On Tuesday, Brown Shoe Company, Inc. (NYSE:BWS) reported its second quarter earnings and discussed the following topics in its earnings conference call. Take a look.
Scott Krasik – BB&T Capital Markets: Couple of questions. August in general seems to be a better retail month given the back-to-school is happening later. So are you seeing an acceleration in your Famous Footwear comps in August relative to the trend we have last quarter?
Diane M. Sullivan – President and CEO: Well I would tell you that we are universally happy with our overall business. Customer counts and conversion rates are up across all of our timing groups and we still are – got a number of weeks to go but I would tell you, Scott, we are really happy.
Scott Krasik – BB&T Capital Markets: Relative to the second quarter can you say what the headwind from toning in terms of the comps are – will be in Q3?
Richard M. Ausick – Division President, Retail: Q3 will be less than 2%. I think it’s like 1.5 to 1.8 something like that.
Scott Krasik – BB&T Capital Markets: So, we should be done at that point?
Richard M. Ausick – Division President, Retail: We certainly hope so.
Scott Krasik – BB&T Capital Markets: Then there is obviously some moving parts Rick in terms of the profitability in Famous in the back half of year. So, maybe talk about your expectations relative to what we’ve seen so far in gross margin at Famous in the back half, fourth quarter looks easy because of the markdown in boots you had to take third quarter. I think athletic probably carry’s slightly lower gross margin, but you probably get better leverage. So, how should we think about gross margins relative to what we’ve seen so far?

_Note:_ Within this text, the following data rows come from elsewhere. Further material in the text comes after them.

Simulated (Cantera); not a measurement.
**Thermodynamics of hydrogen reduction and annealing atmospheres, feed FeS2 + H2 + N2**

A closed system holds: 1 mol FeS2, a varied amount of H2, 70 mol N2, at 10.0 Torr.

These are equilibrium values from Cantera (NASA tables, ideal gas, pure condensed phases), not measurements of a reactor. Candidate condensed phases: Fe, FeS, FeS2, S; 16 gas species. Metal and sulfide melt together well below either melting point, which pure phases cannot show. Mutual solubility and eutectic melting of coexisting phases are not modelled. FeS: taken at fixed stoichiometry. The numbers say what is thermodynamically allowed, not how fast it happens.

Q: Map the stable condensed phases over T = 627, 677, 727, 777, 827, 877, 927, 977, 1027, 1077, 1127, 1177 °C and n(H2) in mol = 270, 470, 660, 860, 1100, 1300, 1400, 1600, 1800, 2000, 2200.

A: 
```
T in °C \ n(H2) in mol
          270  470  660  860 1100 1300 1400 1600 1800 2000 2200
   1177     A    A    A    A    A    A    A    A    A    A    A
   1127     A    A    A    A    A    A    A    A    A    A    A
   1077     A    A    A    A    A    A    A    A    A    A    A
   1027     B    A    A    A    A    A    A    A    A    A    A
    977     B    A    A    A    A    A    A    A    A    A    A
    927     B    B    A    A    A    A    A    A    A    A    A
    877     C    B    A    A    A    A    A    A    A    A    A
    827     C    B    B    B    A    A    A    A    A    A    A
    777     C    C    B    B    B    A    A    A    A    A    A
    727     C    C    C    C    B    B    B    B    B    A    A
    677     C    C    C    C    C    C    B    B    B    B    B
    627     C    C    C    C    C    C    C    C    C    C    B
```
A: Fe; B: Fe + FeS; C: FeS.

Richard M. Ausick – Division President, Retail: The gross margin is relative to what we’ve seen so far will probably be a little less. Again, I think you’ve said the same – you have hit on a couple of things. First of all, athletic, which is driving some of our business right now has a less margin than some of our other categories versus last year, we think, we should be able to maintain or do a little better than last year, so that’s the issue in the fourth quarter from some of the boot issues that we had a year ago. So, I think that’s puts a frame on a little bit. It might be a little less than it’s been because of athletic driving right now. It should get better than last year basically because the boots are getting better.
Scott Krasik – BB&T Capital Markets: Then Russ, just a couple of questions, in terms of the 53rd week, thank you for the SG&A clarification, how does it work on your overall profitability, what’s your expectation?
Russ Hammer – SVP and CFO: So, what we see on the 53rd week is approximately $29 million of sales and we generate a margin of about $10 million on those sales.
Scott Krasik – BB&T Capital Markets: Then again thanks for the bridge on the SG&A, but I mean I guess by my calculation to get to the midpoint of the SG&A guidance even with these additional costs, you’re looking for about $10 million in savings from some of your initiatives. It certainly seems like some of the stuff kicks in the second half of the year and you should get the benefit from almost everything in the second half you’ve gotten in the first half. So, is this just conservatism or is there something else there?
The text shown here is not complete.